Shalom!
In, perhaps, a misguided desire for elegance, I moved our DNS server from an aged and infirm host onto our existing file/mail server (Dell PowerEdge/2450 w/dual PIII/866 CPUs and 2GB RAM, running Fedora Core 1 w/all updates). Since the DNS server sat on a different subnet, I added a second NIC to the file/mail server and created the appropriate files in /etc/sysconfig/network-scripts (ifcfg-eth1 and route-eth{0,1}).
"route -n" shows:
Kernel IP routing table Destination Gateway Genmask Flags Metric Ref Use Iface 128.139.197.0 0.0.0.0 255.255.255.0 U 0 0 0 eth1 128.139.206.0 0.0.0.0 255.255.255.0 U 0 0 0 eth0 169.254.0.0 0.0.0.0 255.255.0.0 U 0 0 0 eth1 127.0.0.0 0.0.0.0 255.0.0.0 U 0 0 0 lo 0.0.0.0 128.139.197.16 0.0.0.0 UG 0 0 0 eth1 0.0.0.0 128.139.206.1 0.0.0.0 UG 1 0 0 eth0
The problem is that although packets received from the two subnets arrive through the corresponding device, *packets sent to a host on a subnet other than 128.139.197.0 exit through eth1.*
Running "ping 128.139.206.12" from a host on the 128.139.206.0 subnet shows that packets exit via eth1, rather than via eth0:
root@efes network-scripts# tcpdump -i eth1 host horen.tau.ac.il tcpdump: listening on eth1 11:54:38.192269 efes.iucc.ac.il > horen.tau.ac.il: icmp: echo reply 11:54:39.202538 efes.iucc.ac.il > horen.tau.ac.il: icmp: echo reply 11:54:40.212855 efes.iucc.ac.il > horen.tau.ac.il: icmp: echo reply
I understand that this is because the metric for eth1 is "0", while the metric for eth1 is "1". If I understand correctly, changing the metric for eth0 to "0" would mean that every packet would be sent to *both* interfaces, giving me a 50% packet loss.
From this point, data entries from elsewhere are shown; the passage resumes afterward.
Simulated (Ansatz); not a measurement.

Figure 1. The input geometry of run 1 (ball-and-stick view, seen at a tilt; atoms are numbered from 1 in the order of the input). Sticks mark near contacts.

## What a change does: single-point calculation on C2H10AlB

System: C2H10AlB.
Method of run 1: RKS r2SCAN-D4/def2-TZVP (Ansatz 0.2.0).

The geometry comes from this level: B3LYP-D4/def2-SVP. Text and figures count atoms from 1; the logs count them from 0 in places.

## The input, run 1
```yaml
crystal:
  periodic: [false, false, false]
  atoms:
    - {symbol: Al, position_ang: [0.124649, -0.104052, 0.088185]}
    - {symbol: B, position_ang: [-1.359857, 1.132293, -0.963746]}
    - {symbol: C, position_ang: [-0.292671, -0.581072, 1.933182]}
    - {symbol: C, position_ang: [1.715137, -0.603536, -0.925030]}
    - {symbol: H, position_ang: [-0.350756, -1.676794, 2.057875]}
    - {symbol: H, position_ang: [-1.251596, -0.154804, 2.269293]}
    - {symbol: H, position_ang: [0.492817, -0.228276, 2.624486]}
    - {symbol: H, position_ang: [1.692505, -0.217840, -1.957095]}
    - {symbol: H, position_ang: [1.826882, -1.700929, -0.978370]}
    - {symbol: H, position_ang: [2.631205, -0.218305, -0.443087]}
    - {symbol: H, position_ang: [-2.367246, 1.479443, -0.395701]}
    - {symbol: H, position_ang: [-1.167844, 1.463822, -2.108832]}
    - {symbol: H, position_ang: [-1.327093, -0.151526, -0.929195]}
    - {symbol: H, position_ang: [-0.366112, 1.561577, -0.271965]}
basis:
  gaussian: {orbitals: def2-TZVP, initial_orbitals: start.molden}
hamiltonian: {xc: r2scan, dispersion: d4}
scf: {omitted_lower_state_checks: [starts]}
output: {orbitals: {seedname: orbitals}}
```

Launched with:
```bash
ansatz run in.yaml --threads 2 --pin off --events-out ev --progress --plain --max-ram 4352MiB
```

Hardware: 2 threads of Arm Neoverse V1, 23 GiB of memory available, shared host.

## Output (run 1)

Is there a way to configure routing on this server so that a packet's source-address is "honored" by the system when responding?
worst-case, I'll cobble together a separate DNS server from an unused PIII/500...
TIA!
Jonathan B. Horen wrote:
Is there a way to configure routing on this server so that a packet's source-address is "honored" by the system when responding?
There are some details lacking, such as what are the addresses of the workstations. In particular the workstation that was pinging in your example.
Here is what I think is happening: The metric field is ignored, but when routes handle duplicate destinations (in this case default or 0/0) the last one added prevails in my experience.
If the workstations were local the interface device routes should prevail. So I am guessing that you pinged the name server address from a different subnet from any in your route table, and the last interface brought up's associated route-ethx defined route is how the response was sent.
Try this experiment: ifdown eth0 ifup eth0
I think you will see all packets to non-local subnets go through eth0 via 128.139.197.16.
There is no harm in either configuration unless you believe one default route is a faster way to get there, or not all the same subnets are accessible via either gateway.
If the former is true, then remove the route-ethx file for the slow gateway route. If the latter is true, then you need to put more specific routes in each of the route-ethx files, not simply designate both of them as default.
There are routing daemons available if there are routing protocols supported by your gateways through which the server can learn the most effective route to a destination. See the quagga package included in fedora core.